I
was helping my uncle furnish a flat in 2021. A studio he’d shortlisted sent across a single-number quote for ₹14 lakh. “All-inclusive.” When we asked what was inside, the answer came back as a five-line email:kitchen, wardrobes, false ceiling, painting, electrical. No quantities. No brands. No drawings.
He signed it. By month five the number had grown to ₹19.2 lakh. Most of it wasn’t anyone cheating — it was things nobody had defined in the first place. A 2.4m wardrobe became 3.1m because the wall was longer than someone remembered. A kitchen got an island that wasn’t in the first conversation. The original quote was a fiction, and the only way to make it true was to keep adding line items nobody had read.
That’s the entire premise of this studio. We design first — layout, mood, materials, 3D — and only then write the BOQ. Every line has a vendor, a quantity, a price. You read it. You push back on it. You sign it. After that, what changes is what you change, and every change becomes its own line.

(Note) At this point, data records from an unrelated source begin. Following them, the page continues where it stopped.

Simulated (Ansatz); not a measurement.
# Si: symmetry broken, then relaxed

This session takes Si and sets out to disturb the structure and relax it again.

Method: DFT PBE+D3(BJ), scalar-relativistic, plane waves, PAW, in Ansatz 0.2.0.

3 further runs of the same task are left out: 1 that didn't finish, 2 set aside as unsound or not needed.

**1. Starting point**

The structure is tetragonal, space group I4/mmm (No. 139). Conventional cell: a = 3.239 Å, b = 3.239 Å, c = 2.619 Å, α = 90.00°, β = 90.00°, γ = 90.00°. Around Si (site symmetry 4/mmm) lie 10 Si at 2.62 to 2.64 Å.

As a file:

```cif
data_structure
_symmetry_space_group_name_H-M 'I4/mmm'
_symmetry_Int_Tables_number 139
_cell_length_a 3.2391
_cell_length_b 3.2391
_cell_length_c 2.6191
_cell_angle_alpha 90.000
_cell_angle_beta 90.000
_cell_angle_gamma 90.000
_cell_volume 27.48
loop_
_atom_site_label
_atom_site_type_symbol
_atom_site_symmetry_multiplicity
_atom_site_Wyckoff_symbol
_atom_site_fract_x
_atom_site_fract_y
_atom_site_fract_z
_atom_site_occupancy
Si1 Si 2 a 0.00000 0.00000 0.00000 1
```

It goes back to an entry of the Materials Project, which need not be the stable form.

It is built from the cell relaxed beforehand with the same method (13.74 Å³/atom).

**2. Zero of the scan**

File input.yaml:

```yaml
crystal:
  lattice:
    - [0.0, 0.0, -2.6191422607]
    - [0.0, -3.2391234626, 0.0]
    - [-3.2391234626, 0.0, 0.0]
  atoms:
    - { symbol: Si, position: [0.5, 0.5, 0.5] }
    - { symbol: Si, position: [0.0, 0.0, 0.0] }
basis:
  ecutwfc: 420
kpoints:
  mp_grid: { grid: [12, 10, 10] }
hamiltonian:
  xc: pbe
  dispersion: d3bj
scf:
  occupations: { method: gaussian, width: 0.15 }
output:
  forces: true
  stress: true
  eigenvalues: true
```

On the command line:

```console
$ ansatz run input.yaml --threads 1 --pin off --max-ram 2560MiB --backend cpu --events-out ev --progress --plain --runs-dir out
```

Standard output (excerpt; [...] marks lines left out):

50+ homes in, final invoices land within 10–15% of the signed BOQ — almost entirely from scope clients added during execution. We can’t promise the number won’t move. Real homes have moving parts, and a thirty-year-old wall sometimes hides things nobody expected. What we promise is that nothing moves quietly.
That’s what we’re selling. Not certainty — clarity. The map will change. You’ll see the change.